Does your Credit Score impact car insurance rates?
Whether you refresh your credit score obsessively or check every year, you may wonder if your car insurance is impacted by your credit score. While credit scores impact different aspects of your life, when it comes to obtaining coverage, it depends. Credit scores can be inconsistent across credit rating firms and may not be an accurate reflection of the driver’s risk. It varies by province in Canada, being illegal or uncommon in some provinces to being more accepted and frequent in other provinces.
Which provinces require a credit check?
For Ontario, it is illegal for your insurance company to look into your credit score to determine your premium or coverage. The province is considering lifting this ban but as of yet, it remains illegal. Checking credit scores by auto insurance companies is also unlawful in Newfoundland and Labrador.
The provinces of British Columbia and Manitoba regulate insurance and do not use your credit score to calculate your insurance or coverage. Saskatchewan also regulates auto insurance and does not use your credit score. However, some private auto-insurers may subject you to a credit check for additional coverage.
Using credit scores is not forbidden by law but uncommon in New Brunswick, Prince Edward Island, and Quebec. For drivers in Nova Scotia, your credit score can be checked only with explicit permission but coverage cannot be denied even with a low score. Similarly, insurance providers in Alberta must get direct consent from the driver to view their credit score.
Bad credit score? Does it impact your insurance at all?
An insurance company considering your credit score equates it to the impression that a higher credit score means higher financial responsibility and lower risk. While a credit score may be a good metric in other fields, but when it comes to auto insurance, it may not correlate to the risk of being in an accident or injuring themselves or others. The insurance company essentially looks at your credit score and history and sketches a correlation with past risk and accident claims from other individuals with similar credit ratings, thus estimating your premium.
If you choose to give your insurance provider your credit history in a province that allows it, your premium may be impacted by your credit rating. However, it may end up being a small factor in the cost of your insurance. Maintaining a good driving record and avoiding tickets and accidents will work for you in reducing your premiums.
Bad driving record? Learn more about car insurance for bad drivers.
Should I check my credit score?
Even if your province does not require a credit check, you should still check your credit score before purchasing insurance since it impacts factors such as the interest rate on the car loan. If you are in a province that asks for your credit score, you can always shop around to find the best deal for you. Or you can use our website to get a free car insurance quote in under 3 minutes!
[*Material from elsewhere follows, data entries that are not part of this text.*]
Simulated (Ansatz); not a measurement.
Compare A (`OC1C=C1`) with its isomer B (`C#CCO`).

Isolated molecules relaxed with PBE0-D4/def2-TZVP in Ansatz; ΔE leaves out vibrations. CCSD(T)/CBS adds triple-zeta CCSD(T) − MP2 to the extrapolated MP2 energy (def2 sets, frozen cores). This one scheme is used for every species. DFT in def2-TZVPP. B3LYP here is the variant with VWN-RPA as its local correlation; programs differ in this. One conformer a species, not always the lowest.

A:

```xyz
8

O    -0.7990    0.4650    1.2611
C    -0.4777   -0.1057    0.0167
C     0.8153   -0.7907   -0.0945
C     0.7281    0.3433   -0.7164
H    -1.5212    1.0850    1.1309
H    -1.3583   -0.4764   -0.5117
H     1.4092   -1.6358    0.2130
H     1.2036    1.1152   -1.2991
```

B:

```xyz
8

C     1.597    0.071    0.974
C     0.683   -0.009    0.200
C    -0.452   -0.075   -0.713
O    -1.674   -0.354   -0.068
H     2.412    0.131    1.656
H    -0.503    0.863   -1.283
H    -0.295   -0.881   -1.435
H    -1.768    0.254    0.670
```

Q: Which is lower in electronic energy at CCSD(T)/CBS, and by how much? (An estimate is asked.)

What is the Insurance Bureau of Canada’s (IBC) voluntary Code of Conduct for Insurers’ Use of Credit Information (and why you should care about it)?
This code was established in 2010 to enhance consumer protection. You can find it on IBC’s website here. Some main guidelines include:
- Requiring insurance companies to get a customer’s informed and express consent prior to collecting credit information
- An insurer cannot deny or cancel an insurance policy only on the basis of a customer refusing this consent
- Has guidance for situations where the customers’ credit rating may have been adversely affected by extraordinary life events
- In case a consumer does not have credit history, the insurers must base their decisions on other relevant information available
While this code is voluntary for insurance companies, it forms a standard of conduct that is endorsed and popularly supported by insurance companies. The consumers should be informed about in order to make an educated choice about their insurance and to know if these are not met with their current provider, they can look around for a better deal.
Ultimately, releasing information about your credit scores is a choice depending on your province. However, it may not end up affecting your auto-insurance premium to a large extent.